Not that I blame her for this reaction; it wasn’t uncommon. One day, I was standing in the sunblasted yard, with its leafless trees nearly dead from thirst, bleakly considering the crumbling adobe bricks and the 22-foot-long hole in the wall where said adobes had melted over time, when the catcher from my softball team drove by. She slowed to a stop and stuck her head out the window, her mouth turned down and her eyebrows furrowed. “Oh, Sterry, so it’s true? You’re not going to try to live there, are you? Can’t you tear it down and build something? Why, nobody’s lived there for years and years.”

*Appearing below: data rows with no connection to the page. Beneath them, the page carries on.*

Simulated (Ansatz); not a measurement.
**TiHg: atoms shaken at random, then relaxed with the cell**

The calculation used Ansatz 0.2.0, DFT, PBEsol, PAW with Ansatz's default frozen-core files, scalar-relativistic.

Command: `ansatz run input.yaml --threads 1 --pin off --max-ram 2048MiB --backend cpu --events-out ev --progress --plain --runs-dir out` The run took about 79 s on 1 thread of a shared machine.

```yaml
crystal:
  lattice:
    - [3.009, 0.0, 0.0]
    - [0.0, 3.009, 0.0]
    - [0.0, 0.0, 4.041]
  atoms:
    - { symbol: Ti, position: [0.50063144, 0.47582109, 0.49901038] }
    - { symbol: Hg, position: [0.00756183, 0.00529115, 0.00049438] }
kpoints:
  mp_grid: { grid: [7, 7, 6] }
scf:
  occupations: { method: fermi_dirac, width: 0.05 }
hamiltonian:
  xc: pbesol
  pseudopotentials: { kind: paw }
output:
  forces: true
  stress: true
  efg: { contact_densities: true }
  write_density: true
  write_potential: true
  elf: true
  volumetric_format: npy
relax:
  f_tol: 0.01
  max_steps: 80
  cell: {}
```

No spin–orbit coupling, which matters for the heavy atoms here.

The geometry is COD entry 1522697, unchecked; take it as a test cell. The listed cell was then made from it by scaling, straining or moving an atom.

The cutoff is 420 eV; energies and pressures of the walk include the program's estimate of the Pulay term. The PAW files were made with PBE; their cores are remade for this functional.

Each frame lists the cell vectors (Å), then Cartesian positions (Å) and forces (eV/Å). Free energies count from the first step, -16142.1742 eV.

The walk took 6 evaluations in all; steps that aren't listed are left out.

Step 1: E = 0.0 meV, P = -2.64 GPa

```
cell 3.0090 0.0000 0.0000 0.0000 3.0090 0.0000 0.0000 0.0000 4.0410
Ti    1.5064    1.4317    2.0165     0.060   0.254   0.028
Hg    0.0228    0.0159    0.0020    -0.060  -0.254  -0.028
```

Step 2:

Well, it had been inhabited, just not by people. As we shoveled and demo-ed and shoveled and demo-ed, we found live bats, venomous spiders, dead cats, live cats, lizards, more bats, and mummified skunks in the walls and below the floor. The aforementioned 22-foot hole in the wall had given critters easy access. At nightfall, the wind scorpions came out—a beneficial but malevolent-looking arachnid with feathery forelegs and a hurried, sashaying gait that suggests it’s late meeting friends at the disco. Despite all this, our house had charm. Sunlight poured in through the 8-foot windows. It had big square rooms and tall ceilings. It was easy to breathe there. 

Our economic situation demanded that we do almost all the work on our own, but we had strong backs. And we weren’t the only industrious, broke, and novice renovators in town. Half the people we knew, it seemed, were involved in similar, long-standing house projects. We fixer-upper types were easy to spot, wild-haired from adobe dust, with wrenches and hammers jammed in our filthy pockets, a faint cloud of sweat and dirt gathering as we thumbed through bills and tool catalogs outside the post office. We milled around the hardware store like a pod of Pigpens, guzzling Gatorade and trading questions about plaster recipes and running electrical line. 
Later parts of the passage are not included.